A cow generous, ha!  She doesn’t give milk, it’s taken from her at great expense and a lot of labor.  Can you imagine the labor it takes to hook up 100 milkers.  Then you have to clean all the equipment and make sure it’s sterilized before doing it all over again that night.  Placid?   Never—again just plain lazy.  All the textbooks tell you how much water a cow will drink.  Sure she will, if it’s pumped for her.  But let one of those bad blue northerners blow in, and if the stock tank is a fair walk away, then see how much she will drink.

She is a firm believer in the old-fashioned caste system–watch any herd of cattle and you’ll see one boss cow.  A new addition to the herd is quickly put in her place.  The cow is a born tyrant. 
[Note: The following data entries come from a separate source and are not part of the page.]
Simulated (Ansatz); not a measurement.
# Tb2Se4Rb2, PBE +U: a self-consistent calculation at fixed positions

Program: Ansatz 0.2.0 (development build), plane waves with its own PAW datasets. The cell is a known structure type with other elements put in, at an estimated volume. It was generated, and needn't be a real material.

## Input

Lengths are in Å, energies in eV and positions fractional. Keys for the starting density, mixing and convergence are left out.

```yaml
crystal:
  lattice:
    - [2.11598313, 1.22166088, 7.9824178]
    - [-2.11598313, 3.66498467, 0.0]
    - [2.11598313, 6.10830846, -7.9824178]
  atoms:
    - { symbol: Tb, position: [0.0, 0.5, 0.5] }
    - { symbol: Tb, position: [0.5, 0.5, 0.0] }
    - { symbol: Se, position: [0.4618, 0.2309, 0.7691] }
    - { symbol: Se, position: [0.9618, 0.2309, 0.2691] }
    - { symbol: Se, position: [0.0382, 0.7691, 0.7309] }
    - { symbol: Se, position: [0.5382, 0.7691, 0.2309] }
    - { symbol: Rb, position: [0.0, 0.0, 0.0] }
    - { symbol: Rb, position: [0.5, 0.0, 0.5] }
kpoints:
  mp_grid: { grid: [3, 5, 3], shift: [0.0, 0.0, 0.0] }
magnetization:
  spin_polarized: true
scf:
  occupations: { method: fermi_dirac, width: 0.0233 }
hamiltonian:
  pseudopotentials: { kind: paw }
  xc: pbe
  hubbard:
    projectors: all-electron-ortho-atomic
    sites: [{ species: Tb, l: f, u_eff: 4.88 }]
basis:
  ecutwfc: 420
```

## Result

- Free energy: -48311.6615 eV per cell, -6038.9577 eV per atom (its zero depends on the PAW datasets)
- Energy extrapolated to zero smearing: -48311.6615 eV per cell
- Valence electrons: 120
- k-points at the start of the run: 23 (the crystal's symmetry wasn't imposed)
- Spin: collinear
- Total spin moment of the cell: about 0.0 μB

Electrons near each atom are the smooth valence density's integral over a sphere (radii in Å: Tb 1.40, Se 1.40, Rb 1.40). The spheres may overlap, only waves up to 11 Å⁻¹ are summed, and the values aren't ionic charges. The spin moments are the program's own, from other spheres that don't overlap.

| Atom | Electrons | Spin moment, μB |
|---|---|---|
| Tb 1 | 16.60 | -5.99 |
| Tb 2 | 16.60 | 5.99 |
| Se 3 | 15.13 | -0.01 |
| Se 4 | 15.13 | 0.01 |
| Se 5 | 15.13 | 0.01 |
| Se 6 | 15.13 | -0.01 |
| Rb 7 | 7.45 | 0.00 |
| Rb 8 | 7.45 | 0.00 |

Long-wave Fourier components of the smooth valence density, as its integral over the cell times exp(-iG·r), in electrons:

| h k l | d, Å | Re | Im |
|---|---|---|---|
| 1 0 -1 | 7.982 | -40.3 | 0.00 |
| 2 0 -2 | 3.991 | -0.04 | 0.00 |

I’ve also heard that cows don’t really sleep.  This doesn’t surprise me too much because she’s much too busy casing the joint for a weak spot in the fence so she can make her escape. 

The milk cow is far from stupid though, she can even tell time.  Case in point: when you are in a hurry, a cow will never accommodate you by coming to the milking barn on time just because there’s feed in there.  She’ll dawdle at the far end of the field until you go and issue an engraved invitation in the form of a stick or a well placed rock.

Never make the mistake in thinking that all cows are the same.  We’ve got glamour girls, introverts, extroverts, worry warts and motherly types.  We’ve had airheads, screwballs, business women and career girls.  But that would take another story. 

In fact, instead of trying to tell you all I know about dairy cows, I think I’ll exact a small bit of revenge this morning.  I’m going to McDonald’s for a Char-burger and a glass of milk.